Felixstowe and Union Agree to Two-Year Wage Deal for Dockworkers
The operators of the Port of Felixstowe, the UK’s largest container port, and Unite the Union confirmed that dockworkers at the port have accepted a new two-year contract adverting the threat of further strikes at the port. Both sides welcomed the deal with the union calling the terms significant and Hutchison Ports owners of Felixstowe noting it was the earliest that the annual pay review had been settled and cleared the way for the stevedoring contract negotiations with shipping lines.
Unite had staged two strikes against the Port of Felixstowe, each lasting eight days, in August and September effectively closing the port’s container and Ro-Ro operations. Approximately 1,900 dockworkers and other employees struck primarily for higher wages. Major shipping lines diverted ships mostly to ports on the European continent planning to transship containers after the strikes but some vessels found themselves stuck at the dock in the UK during the strikes.

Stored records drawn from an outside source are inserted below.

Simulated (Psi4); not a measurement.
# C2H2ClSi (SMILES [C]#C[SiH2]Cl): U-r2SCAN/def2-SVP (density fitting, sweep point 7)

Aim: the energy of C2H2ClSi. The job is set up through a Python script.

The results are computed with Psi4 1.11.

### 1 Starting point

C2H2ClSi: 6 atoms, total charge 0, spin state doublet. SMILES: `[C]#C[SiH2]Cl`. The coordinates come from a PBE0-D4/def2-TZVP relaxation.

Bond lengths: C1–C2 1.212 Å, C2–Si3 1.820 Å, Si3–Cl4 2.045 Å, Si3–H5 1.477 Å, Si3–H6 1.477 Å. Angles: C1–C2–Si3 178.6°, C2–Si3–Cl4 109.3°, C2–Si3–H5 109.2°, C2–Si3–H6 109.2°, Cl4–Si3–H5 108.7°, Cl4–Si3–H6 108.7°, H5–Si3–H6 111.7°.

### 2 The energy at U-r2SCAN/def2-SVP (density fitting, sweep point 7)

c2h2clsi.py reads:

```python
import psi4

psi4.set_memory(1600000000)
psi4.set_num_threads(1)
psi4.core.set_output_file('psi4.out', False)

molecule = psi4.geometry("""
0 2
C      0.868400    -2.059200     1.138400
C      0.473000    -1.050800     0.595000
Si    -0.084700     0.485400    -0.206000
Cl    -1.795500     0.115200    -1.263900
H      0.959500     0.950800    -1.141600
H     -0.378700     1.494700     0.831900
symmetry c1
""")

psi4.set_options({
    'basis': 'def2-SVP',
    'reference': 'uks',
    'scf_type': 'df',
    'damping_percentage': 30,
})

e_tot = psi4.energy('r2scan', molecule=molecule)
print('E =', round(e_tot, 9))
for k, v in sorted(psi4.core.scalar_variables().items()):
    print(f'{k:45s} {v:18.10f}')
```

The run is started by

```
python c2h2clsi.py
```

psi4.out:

The union demanded a pay increase that exceeded the rate of consumer inflation in the UK which was then about 10 percent. Felixstowe offered a seven percent increase which the union said was effectively a pay cut due to the rate of inflation. After the second strike, however, the union said it was optimistic that the dispute could be resolved through negotiations.
Unite reports that the terms of the two-year agreement called for a seven percent wage increase retroactive for 2022 and an additional one-off payment of £500 ($619). For 2023, the wage increase rises to 8.5 percent plus a further one-off payment of £1,000 ($1,240). Striking workers at Liverpool settled their wage dispute recently with a nine percent wage increase or a total value according to the union of between 14 and 18 percent based on job grades and one-time payments. The union said the total value of the Felixstowe agreement, which was accepted by 90 percent of members in a vote, would be 15.5 percent.
Robert Ashton, Chief Operating Officer at the Port of Felixstowe, said in a statement that the agreement “provides welcome certainty and stability at a time when our employees, like everyone else, are facing an increase in the cost of living."
First two fully autonomous trucks are moving cargo at the port of Felixstowe
Both in the UK and earlier in 2022 port workers in Germany struck based on wages as opposed to the ongoing U.S. West Coast labor talks which are believed to center on the role of automation in the ports. The same day Felixstowe confirmed its union agreement the port also highlighted the introduction of new automation at the port.
They said they believed Felxistowe was becoming the first port in Europe to introduce two battery-powered autonomous terminal tractor units (ATs) into mixed traffic container terminal operations. The autonomous trucks use a digital map which is loaded to a fleet management system that controls the navigation around the port. They combine that map with its onboard GPS navigation to track its real-time position. The autonomous trucks use LiDAR, a light sensing technology that creates a 3D map of the area around the truck using a laser and receiver, which combines with its onboard 360-degree cameras
“These new autonomous trucks represent a significant technological step forward for the Port of Felixstowe,” said Clemence Cheng, Chief Executive Officer at the Port of Felixstowe. “The tools underpinning port operations have evolved continuously and we already have a range of very advanced systems and equipment in place but this is the first time we will have wholly driverless vehicles.”